Finance ministers and central bankers will be greeted with dire warnings that if they do not take immediate action to boost growth and consumption, the world risks slowing to the point that recession is possible.
The IMF opened the week by cutting its forecast for world economic growth for the third time in six months, saying growth has been "too slow for too long."
It said intensifying financial and political risks around the world, from volatile financial markets to the Syria conflict to global warming, had left the economy "increasingly fragile."
And it said it was concerned over rising nationalism and "fraying" unity in the European Union under pressure from the migration crisis and the possibility Britain might pull out of the European Union - Brexit. Britain votes on whether to remain in the 28-nation EU on June 23.
The Fund lowered its growth forecast for 2016 to 3.2 per cent, compared to the 3.8 per cent it expected a year ago.
"Lower growth means less room for error," IMF chief economist Maurice Obstfeld said.
"The weaker is growth, the greater the chance that the preceding risks, if some materialize, pull the world economy below stalling speed." The meetings open amid a rise in countries seeking aid from the IMF and the World Bank.
Last week Angola, its finances battered by the plunge in oil prices, requested a three-year bailout program from the Fund.
And the World Bank said Monday that its lending to needy countries surged last year "to levels never seen outside a financial crisis." In meetings with the 189 country members of both institutions, and in parallel meetings of the G20 leading economies, the message will be that each country needs to try harder to reverse the downturn.

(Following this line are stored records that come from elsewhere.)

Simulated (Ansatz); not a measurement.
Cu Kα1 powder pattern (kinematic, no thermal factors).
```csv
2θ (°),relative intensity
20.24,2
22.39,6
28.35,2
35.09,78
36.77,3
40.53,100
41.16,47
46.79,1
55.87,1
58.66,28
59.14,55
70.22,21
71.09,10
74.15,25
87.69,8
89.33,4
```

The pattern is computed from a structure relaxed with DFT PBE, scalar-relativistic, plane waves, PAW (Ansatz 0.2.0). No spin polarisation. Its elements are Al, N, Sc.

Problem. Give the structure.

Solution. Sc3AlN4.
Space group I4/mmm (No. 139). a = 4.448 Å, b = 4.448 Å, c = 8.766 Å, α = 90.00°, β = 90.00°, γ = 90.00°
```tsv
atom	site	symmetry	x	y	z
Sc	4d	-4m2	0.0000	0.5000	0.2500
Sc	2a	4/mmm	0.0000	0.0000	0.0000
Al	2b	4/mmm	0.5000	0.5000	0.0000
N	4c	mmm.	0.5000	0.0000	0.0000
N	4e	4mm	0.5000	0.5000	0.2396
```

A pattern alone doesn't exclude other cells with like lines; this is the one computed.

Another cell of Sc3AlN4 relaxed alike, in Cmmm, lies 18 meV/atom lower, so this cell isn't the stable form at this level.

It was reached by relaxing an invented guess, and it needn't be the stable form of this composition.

Those with stronger finances need to spend and invest, in infrastructure for example; others need to restructure and reform in ways that boost economic activity.
But also in the air is a need for a Plan B if growth and confidence further deteriorate, especially as doubts rise about the efficacy of the low and negative interest rates of leading central banks.
"Policymakers also need to make contingency plans and design collective measures for a possible future in case downside risks materialize," the Fund said.
Going into the meetings however there were few signs of a collective effort likely to emerge.
The Germans - who are pushed to do more spending - want to see more reforms by others. But, said one person closely familiar with German officials' thinking, structural reform "is like the Yeti: many people say they have seen it, but we really don't even know if it exists." Meanwhile the United States, the world's largest and, among developed countries, the healthiest economy, wants to see others doing the heavy lifting.
"The United States cannot and must not be the only engine of growth," a senior treasury official said this week.
Underpinning the talk of policy and macroeconomics, however, is the issue of confidence among people around the world not seeing conditions for themselves improve after years.
With unemployment already high in many regions like Europe and rising in emerging and poorer countries, he added, "We definitely face the risk of going into doldrums that could be politically perilous."
Political challenges are already stirring the pot, from the crisis in Brazil, South America's recession-bound largest economy, to the conflicts in the Middle East, to Europe's nationalist reaction to migration crises and terrorism.
The IMF said that the threat of Brexit "could do severe regional and global damage by disrupting established trading relationships."
The meetings could also turn their focus to one source for feelings that economies are only serving elites: the "Panama Papers" trove of leaked documents showing how the wealthy and powerful set up and funnel money through anonymous companies in tax havens.
Global officials are already examining the Panama Papers for information on possible tax evasion.
Vitor Gaspar, who heads the public finances department at the IMF, called "simply unacceptable" the perception that the well-off are not paying their fair share, when "in many places around the world people are asked to contribute more to public finances."